For representative East vs. West debates on human rights, one is referred to two recent excellent papers. First one authored by Prof. Albert H.Y. Chen, Dean of the Faculty of Law, University of Hong Kong, entitled “Chinese Cultural Tradition and Modern Human Rights.” Second one is a featured story published Nov. 24, 2006 by People’s Daily Online, entitled “Harmony: China’s Creation to Promote Human Rights.” It is fair to point out, elements for and against human rights were contained in both East and West cultural heritage. The modern development of human rights in the West is not cultural specific to the West but has universal significance and general applicability for all cultures. In fact the ideal of universal benevolence and universal education were the corner stones of Confucian teaching. The Chinese civil examination was the first historical large scale comprehensive system to provide equal advancement opportunity to all its citizens.

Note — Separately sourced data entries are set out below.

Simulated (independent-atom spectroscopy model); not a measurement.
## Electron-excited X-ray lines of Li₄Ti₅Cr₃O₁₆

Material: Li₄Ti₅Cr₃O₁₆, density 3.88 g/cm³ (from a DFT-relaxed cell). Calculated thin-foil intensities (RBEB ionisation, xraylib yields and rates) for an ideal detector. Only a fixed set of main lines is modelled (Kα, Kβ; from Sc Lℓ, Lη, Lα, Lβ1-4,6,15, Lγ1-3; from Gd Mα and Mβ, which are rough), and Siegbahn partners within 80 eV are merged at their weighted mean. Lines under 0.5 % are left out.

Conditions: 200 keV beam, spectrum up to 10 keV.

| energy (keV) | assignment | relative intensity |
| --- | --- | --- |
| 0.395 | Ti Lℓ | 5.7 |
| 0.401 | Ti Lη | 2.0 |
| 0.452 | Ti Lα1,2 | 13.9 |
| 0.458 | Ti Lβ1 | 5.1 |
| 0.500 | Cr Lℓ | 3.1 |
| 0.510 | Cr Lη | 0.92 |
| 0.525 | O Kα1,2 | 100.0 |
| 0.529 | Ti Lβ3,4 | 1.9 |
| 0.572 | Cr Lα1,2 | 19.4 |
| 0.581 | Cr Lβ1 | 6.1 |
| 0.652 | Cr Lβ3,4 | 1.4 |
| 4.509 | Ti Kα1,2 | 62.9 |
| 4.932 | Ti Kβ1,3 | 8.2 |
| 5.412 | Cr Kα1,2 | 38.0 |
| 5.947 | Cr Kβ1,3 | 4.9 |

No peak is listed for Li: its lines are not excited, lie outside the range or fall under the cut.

In the first paper, Prof. Chen concluded “Thus it would be possible for us to rehabilitate the virtues and insights of Confucianism and other precious elements in the rich and great Chinese cultural tradition which modern Chinese deserve to feel proud of, and simultaneously work for the further democratization and better protection of human rights in China of the 21st century. This, I believe, is the way forward for China, and the lesson finally learnt from the immense sufferings which the Chinese people have endured in the throes of modernization in the last two centuries.” This on going process of improving human rights in different degrees, with the progress of modern human society is applicable to all other nations and U. S. is no exception. In fact as the most prosperous major nation in the world, the U.S. massive penal correction system failed to stop the crime rate from being the highest in the world. This is a sign of societal imbalance in education vs. penal correction in the application of human rights principle.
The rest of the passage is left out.